JetBrains, the maker of the multi-language IntelliJ IDEA, released the first milestone of its upcoming IDEA 9 IDE. Main new features in IDEA include support for Java EE 6, OSGi, Android development, as well as improved support for Flex and enterprise Java frameworks.
Also part of the new release is a context-aware task manager, similar to the popular Mylyn tool in Eclipse:
You can [tie] your JIRA account and IntelliJ IDEA together via Project Settings dialog, Tasks, Servers panel, then activate a task via Tasks, Activate Task menu... It cleans your workspace, creates a change list, and optionally loads a stacktrace into IntelliJ IDEA (if there is an exception description in that task).
The tasks managed in this manner include JIRA as well as local task annotations inside the source code.

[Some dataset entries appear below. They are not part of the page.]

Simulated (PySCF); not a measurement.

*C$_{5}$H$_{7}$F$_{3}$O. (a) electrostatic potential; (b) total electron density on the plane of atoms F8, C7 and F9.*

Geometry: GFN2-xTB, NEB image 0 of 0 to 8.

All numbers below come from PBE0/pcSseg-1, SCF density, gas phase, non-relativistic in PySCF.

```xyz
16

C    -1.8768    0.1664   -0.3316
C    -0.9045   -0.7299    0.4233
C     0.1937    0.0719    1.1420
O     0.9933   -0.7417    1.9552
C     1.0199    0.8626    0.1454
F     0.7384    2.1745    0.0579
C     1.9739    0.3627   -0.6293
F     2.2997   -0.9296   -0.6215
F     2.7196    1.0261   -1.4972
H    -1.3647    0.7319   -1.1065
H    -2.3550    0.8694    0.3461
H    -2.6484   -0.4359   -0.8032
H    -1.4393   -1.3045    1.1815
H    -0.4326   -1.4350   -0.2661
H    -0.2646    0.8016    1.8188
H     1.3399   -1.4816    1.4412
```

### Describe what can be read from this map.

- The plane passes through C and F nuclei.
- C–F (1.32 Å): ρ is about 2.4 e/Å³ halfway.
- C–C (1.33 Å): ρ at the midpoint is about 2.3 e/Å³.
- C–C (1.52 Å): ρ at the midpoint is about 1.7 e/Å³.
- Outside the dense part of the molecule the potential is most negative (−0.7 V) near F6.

For developers wanting to use the latest Java EE 6 features, IntelliJ supports updates to the Java Persistence AP, EJB 3.1, JSF 2.0, Servlet 3, Web Beans, and Bean Validation. In addition, IDEA 9 also provides integration with Glassfish Preview 3.
Extended support for Flex includes AIR development, as well as an ActionScript code hierarchy browser. This brings the code analysis features familiar to Java developers to Flex development as well.
What do you think of the latest IntelliJ features?
> … > > Also part of the new release is a context-aware task > manager, similar to the popular Mylyn tool in > Eclipse: > > You can [tie] your JIRA account and IntelliJ IDEA > together via Project Settings dialog, Tasks, Servers > panel, then activate a task via Tasks, Activate Task > menu... It cleans your workspace, creates a change list, > and optionally loads a stacktrace into IntelliJ IDEA (if > there is an exception description in that task). > > … > > What do you think of the latest IntelliJ features?
Task integration, hrm. I do my own task management external to my IDE - less than 50% of my work is done in Java, and no IDE has been sufficient in Java+other to my taste - making this feature useless. I always wonder, if I hide the task panel, does the program not expend any resources on it? I have the same question about Eclipse when I have to use it - does Mylyn stop taking up my cycles if I never touch it?
About that stack trace, though ... I've always wanted the ability to input a stack trace somehow and get the IDE to open the source for it with bookmarks of some sort on each line referenced. Anyone know how to enact that in any IDE?
> ... I always wonder, if I > hide the task panel, does the program not expend any > resources on it? I have the same question about Eclipse > when I have to use it - does Mylyn stop taking up my > cycles if I never touch it?
Good question. I used to use Mylyn, but lost interest when the integration with FogBugz ceased to be free. Since then, I've just disabled all of the Mylyn related modules/plugins.
> About that stack trace, though ... I've always wanted the > ability to input a stack trace somehow and get the IDE to > open the source for it with bookmarks of some sort on each > line referenced. Anyone know how to enact that in any IDE?
Do you know about the "Java Stack Trace Console" in Eclipse? If you're in the Console view, you can click on the Open Console toolbar menu and open a stack trace console. When you paste Java stack traces into it, the method references become links to the source. I'm not sure about support for other languages, but at least the foundation is there.